- 43 and 50 inches TVs have become more affordable due to local manufacturing.
- Digital Payments have presented an easy option for consumers and retailers.
He said, “Manufacturing of consumer electronics has started at a very good pace in India. When a brand imports consumer electronic goods from another country, the maximum transaction is done in Dollars and when the Rupee value depreciates against Dollar, these products get more expensive.”
He continued, “However, in segments like 43 and 50 inch TVs, the case is completely different. I think manufacturing these in India has given a boost to the market. It is clearly evident that the prices of bigger size TVs have come down substantially. I credit local manufacturing for that.”
Here are some more interesting excerpts from the conversation
ACE- When did you start this business? What prompted you to start this business?
YD – We started this business in 2003. Amrit Electronics at that time was a direct dealer of BPL brand. We were also dealing with some of LG’s products at that time. BPL used to be one of the best-selling consumer electronics brands at that time.
I choose this business as there was lots of growth in consumer electronics back then. The demand for consumer electronics was peaking here. We had a perfect time, location and finances to enter this business.
ACE- What’s your vision for your business and India’s ACE industry?
YD- Amrit Electronics now retails premium consumer electronics. We aim to become a one-stop-shop for consumers who are interested in buying premium consumer electronics in Gurugram and nearby cities.
I think this is a tough time for our business. We are facing severe competition from the online sales channel. The likes of Amazon and Flipkart are dominating the consumer electronics retail scene at the moment. They have the ability to offer price points that are hard to match. As earlier mentioned, we deal with high-value products only. If you sell a product of Rs 50,000 or and you are not able to earn eight to 10 per cent margin, it is of no use.
Demonetization and GST Implementation have also set us back in terms of business value. The demand of consumer electronics in the offline channel is decreasing.
ACE – How do you see India’s ACE (Appliances and Consumer Electronics) industry growing from here?
YD- Consumer electronics manufacturing is increasing in India. When a brand imports consumer electronic goods from another country, the maximum transaction is done in Dollars and when the Rupee value depreciates against Dollar, these products get more expensive.
However, in segments like 43 and 50 inch TVs, the case is completely different. I think manufacturing these in India has given a boost to the market. It is clearly evident that prices of bigger size TVs have come down substantially. I credit local manufacturing for that.
ACE – How’s your business doing in this FY? There’s a lot of news of growth from the ACE sector—are you witnessing it too, in your business?
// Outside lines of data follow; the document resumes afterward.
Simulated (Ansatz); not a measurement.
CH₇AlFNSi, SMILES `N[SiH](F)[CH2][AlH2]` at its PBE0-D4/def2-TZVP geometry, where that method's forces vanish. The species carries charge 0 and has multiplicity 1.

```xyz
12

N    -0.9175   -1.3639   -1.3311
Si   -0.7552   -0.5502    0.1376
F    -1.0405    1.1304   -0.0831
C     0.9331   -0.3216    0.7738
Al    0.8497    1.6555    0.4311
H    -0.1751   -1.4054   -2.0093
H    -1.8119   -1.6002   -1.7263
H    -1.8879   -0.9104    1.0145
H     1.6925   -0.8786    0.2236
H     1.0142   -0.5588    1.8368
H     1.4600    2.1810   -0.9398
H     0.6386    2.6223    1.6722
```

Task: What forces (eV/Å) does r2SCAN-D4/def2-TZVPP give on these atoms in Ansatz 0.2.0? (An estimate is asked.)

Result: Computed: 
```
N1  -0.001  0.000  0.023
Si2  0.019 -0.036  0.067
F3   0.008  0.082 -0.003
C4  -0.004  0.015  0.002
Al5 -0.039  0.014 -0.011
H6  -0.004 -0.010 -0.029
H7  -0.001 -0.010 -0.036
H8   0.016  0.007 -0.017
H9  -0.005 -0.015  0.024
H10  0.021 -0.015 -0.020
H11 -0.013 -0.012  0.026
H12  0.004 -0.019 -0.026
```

YD- We are witnessing good growth in AC and smart TV verticals. The demand for inverter ACs is rising here. One major reason behind that could be inverter AC’s capability to lower power bills by consuming less electricity. Company’s claim that these consume up to 40 per cent less electricity than normal ACs. The best part is the fact that inverter ACs are now available at prices of normal ACs.
Additionally, ACs and TVs are now becoming necessity products. A lot of people want to install these in every room of their homes. So if a consumer has the spending power, he does not hesitate in buying separate ACs and TVs for all the rooms in his house.
ACE- Any new strategy implemented by your team in this FY that’s resulting in growth?
We have placed a wide range of Inverter ACs on display. Amrit Electronics also tries to drive sales using schemes as per seasons. We even announce offers and give away freebies like stabilizers with the purchase of ACs. Helping consumers get consumer electronics financed is also working out for us.
ACE – Any product segments or brands that are affecting your business positively or negatively?
YD – Apart from the online sales channel we are facing tough challenges from large format retailers like Vijay Sales, Croma, Reliance Digital. Consumer electronics brands prefer them as they order products in bulk. Additionally, they are also offered more margins than us.
We try our best to negotiate with brands for better schemes and select models that are different from the markets including online and large format retailers. This helps in decreasing competition. We try to pitch additional warranty or AMCs on consumer electronics products.
ACE – What’s your strategy for products that get discontinued or obsolete? How do you avoid losses on them?
YD- We try to liquidate existing stock before the launch of new products line up. We also make purchases at that time carefully. Every company updates its product lineup according to seasons now. So, whenever any stock is stuck in our store, we request brands to support us in liquidation of those. At times we get the support and at time we do not.
It is simple if brands suport us we are able to avoid losses and if they do not, we most of the time end up in losses.
ACE – How are you handling the challenges created by online portals like Amazon and Flipkart?
YD- There are challenges from the online sales channel but since the new Govt policies came in, those challenges have reduced to some extent. We also try to place different products in the display but still when online channel tries to drive sales through discounts, we suffer.
ACE- Are you accepting digital payments from customers through Debit Cards, Credit Cards, PayTM, etc? Are you seeing an increase in the same? Do you have a finance facility? Do you have finance facilities for consumers?
YD- We are accepting digital payments and we are witnessing good growth in that. Digital Payments have presented an easy option for consumers and retailers. Earlier, we had to wait for up to three days to get cheques cashed from banks.
We have almost all the major finance facilities. These include Bajaj finserv, Home Credit, HDB Finance and Axis bank. We also offer finance from credit cards. Now maximum consumers do not make full payments at the time of purchase, they prefer to go with the finance.
ACE- What’s your take on the erosion of margins because of commissions on cards, payment gateways, etc on digital payments? How do you manage this challenge?
YD- Digital payments cost us around 1.5 per cent but we have to bear that cost. In case our margins are getting a hit due to extra discounts, then we propose Google pay, Phone Pay and other UPI Payment methods to the consumer.
ACE- Do you have the ambition to launch your own brand of products in the future too? If yes, any product range that you’d like to?
YD- There is a lot of competition from the online channel, and from offline retailers. The profitability is decreasing so we are planning something different. We are planning for a new brand and probably we will launch products like water purifiers and LED TVs under this brand.